Comparative advantage – three distortions

If one assumes that there will be no large-scale state intervention, the (tradable) sectors that are likely to expand most rapidly will be those with a growing comparative advantage. But comparative advantage is not simply a matter of initial endowments. It develops over time and is shaped, in part, by government policy, including industrial policy. Looking at South Africa’s revealed comparative advantage, one could easily conclude that we cannot compete in more labour-demanding sectors. But before accepting this conclusion at face value, it is important to note that our revealed comparative advantage has been fundamentally distorted in three ways.

Firstly, the historical, systematic undermining of black education has limited the supply of skills and, therefore, hugely raised the cost of manufacturing. Since 1994, what can generously be described as a ‘false start’ in the rehabilitation of black education and artisanal training has continued to militate against competitiveness in the more labour- demanding sectors. A striking feature of the labour market in South Africa is not so much that the wages of production workers are higher than those of its competitors (although in many cases they are), but the exorbitant costs of managers and skilled staff. Based on data from a detailed international survey of manufacturing and some service sectors, a 2007 World Bank study found that unskilled workers in South Africa earned slightly less than in Poland but somewhat more than in Brazil. However, managers’ wages were 2.5 and 3 times higher than in Poland and Brazil respectively. Wages of professional and skilled employees in South Africa were also much higher than in the other two countries.

Secondly, the market power of large upstream producers in sectors such as steel and chemicals has profoundly disadvantaged more labour-intensive downstream production. Upstream producers such as Arcelor-Mittal and Sasol have been able to use import parity pricing, so that local fabricators of metal and plastic products have derived no advantage from the low domestic production costs of key inputs such as steel, aluminium and basic chemicals.

The third distortion has been that heavy industry has benefited enormously from very substantial direct and indirect state support. For example, aluminium production is based entirely on low-priced electricity to process imported bauxite. Cheap electricity has been a function not just of abundant coal resources, but also of the extraordinary electricity pricing policy. Eskom’s heavy over-investment in electricity capacity in the 1970s and early 1980s led government to set extremely low tariffs to attract huge investments in a series of metal processing plants. And then, with capacity running out, agreements were still being reached in 2007 (for example, with Alcan for an aluminium smelter at Coega) at highly concessionary electricity prices. In addition, the smelter investment was in line for multi-billion rand investment and tax allowances. By late 2009, however, the pressure of the heavy demand on South Africa’s capacity to generate electricity led to the cancellation of the project. This R21billion greenfield investment would have employed just 800 people, with almost the entire output expected to have been exported in its primary form.

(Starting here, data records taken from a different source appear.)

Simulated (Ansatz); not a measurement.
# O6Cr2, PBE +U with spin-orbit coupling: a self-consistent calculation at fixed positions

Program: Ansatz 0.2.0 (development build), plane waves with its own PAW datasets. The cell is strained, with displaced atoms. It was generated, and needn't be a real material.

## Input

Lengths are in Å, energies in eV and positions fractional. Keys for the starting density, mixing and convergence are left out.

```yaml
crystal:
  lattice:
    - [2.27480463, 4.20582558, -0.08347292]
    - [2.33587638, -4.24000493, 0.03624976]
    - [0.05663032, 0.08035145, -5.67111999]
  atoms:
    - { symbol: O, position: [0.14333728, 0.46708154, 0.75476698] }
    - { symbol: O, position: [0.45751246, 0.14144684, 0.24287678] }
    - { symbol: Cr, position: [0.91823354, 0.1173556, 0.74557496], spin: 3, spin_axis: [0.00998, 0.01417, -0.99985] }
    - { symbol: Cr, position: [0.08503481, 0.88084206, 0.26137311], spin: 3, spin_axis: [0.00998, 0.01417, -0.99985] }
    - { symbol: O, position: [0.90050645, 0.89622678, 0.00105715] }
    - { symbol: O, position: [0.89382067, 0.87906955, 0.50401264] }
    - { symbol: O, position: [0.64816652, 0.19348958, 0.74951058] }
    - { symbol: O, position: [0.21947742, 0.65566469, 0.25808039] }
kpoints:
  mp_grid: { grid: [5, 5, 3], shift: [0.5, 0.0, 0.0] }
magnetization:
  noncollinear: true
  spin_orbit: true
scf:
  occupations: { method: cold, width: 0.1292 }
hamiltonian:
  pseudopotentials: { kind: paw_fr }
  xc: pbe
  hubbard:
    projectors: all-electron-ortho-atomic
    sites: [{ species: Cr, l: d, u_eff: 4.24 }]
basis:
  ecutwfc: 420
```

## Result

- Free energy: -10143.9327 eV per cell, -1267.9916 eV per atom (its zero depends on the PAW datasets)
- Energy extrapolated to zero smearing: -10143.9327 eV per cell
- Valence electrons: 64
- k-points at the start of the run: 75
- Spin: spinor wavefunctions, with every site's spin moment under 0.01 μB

There has been public outrage at the disclosure of Eskom’s preferential pricing arrangements with other large, energy-intensive industries, such as BHP Billiton’s aluminium smelters. Such deals are now being reviewed in the light of the changing economic circumstances. However, the long history of artificially low electricity prices has led the economy to its current predicament: where electricity supply is inadequate and prices are rising sharply as Eskom battles to fund massive expansion of capacity.

The impact of industrial policy

While the clearly stated objective of current industrial policy is to restructure the economy to promote growth and jobs, some of the very substantial support programmes provided by government have reinforced rather than altered the industrial development path. In the 1990s, an accelerated depreciation allowance, under the 37E incentive, was given to major resource-based projects such as Columbus Stainless Steel and Saldanha Steel. From 2002 to 2005, the Strategic Industrial Projects (SIP) programme provided tax relief that was equivalent to R7.7bn for large capital-intensive projects, mostly in sectors such as steel, ferro-alloys, aluminium and basic chemicals.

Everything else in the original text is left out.